European Central Bank policymakers have said that they do not want the bank to make a profit on the Greek government bonds it bought at well below face value in 2010.
Instead it may pass the profits on to eurozone member states and that money could then go to Greece to help Athens avoid a chaotic default.
Governing council members Joerg Asmussen and Luc Coene both backed an idea floated by ECB President Mario Draghi last week.
The ECB has faced increasing political pressure to play a more direct role in helping Greece stabilise its finances and avoid a ruinous default.
Coene, Belgium’s central bank chief, said earlier the ECB had decided to distribute profits from Greek bonds to member states, which they could decide to pass on to Athens.
“What we have agreed in the euro system is that we indeed do not wish to make a profit from the transactions with Greece and, when the profit from past years is distributed, each government will determine what proportion is due to Greece,” Coene said.
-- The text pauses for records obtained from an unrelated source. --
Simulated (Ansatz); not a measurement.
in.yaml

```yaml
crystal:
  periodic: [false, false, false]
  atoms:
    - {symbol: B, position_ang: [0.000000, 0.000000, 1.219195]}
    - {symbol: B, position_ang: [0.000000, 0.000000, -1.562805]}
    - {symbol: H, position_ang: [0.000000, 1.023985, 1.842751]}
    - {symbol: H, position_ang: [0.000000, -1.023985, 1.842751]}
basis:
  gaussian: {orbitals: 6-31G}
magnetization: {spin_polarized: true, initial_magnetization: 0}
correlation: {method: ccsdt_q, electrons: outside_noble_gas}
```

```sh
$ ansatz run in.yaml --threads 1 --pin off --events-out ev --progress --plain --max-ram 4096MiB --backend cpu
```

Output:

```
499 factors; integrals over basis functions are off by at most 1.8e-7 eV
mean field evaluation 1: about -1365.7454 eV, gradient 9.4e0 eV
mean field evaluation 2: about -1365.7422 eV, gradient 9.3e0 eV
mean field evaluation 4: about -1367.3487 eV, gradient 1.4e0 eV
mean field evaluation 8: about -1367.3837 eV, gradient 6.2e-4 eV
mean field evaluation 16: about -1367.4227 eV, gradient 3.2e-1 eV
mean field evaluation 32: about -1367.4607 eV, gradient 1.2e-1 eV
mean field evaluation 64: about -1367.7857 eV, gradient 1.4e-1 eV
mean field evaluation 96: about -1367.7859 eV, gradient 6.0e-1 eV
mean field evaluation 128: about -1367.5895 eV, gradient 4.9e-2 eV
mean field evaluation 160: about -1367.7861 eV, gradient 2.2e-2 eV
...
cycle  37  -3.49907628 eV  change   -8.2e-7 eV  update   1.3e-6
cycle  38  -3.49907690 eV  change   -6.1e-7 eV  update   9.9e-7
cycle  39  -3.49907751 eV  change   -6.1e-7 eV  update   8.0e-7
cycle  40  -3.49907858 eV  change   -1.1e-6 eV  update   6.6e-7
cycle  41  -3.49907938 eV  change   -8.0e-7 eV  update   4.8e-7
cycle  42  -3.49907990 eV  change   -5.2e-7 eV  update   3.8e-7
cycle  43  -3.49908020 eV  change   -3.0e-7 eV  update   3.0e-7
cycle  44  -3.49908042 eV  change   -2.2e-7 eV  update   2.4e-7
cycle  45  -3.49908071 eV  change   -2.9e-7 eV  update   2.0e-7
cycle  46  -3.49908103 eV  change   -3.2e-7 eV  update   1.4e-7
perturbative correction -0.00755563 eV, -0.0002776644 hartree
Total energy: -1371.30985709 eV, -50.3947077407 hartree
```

“It is for the governments to decide what to do,” he added.
Profits from the ECB’s bonds will only become available when the bonds mature, meaning the money is likely to come in in dribs and drabs over years rather than in one easy lump sum.
If the money was needed up front, however, the ECB could get round the problem by selling the bonds to the eurozone rescue fund, the EFSF, at their full value rather than the discount price it paid for them.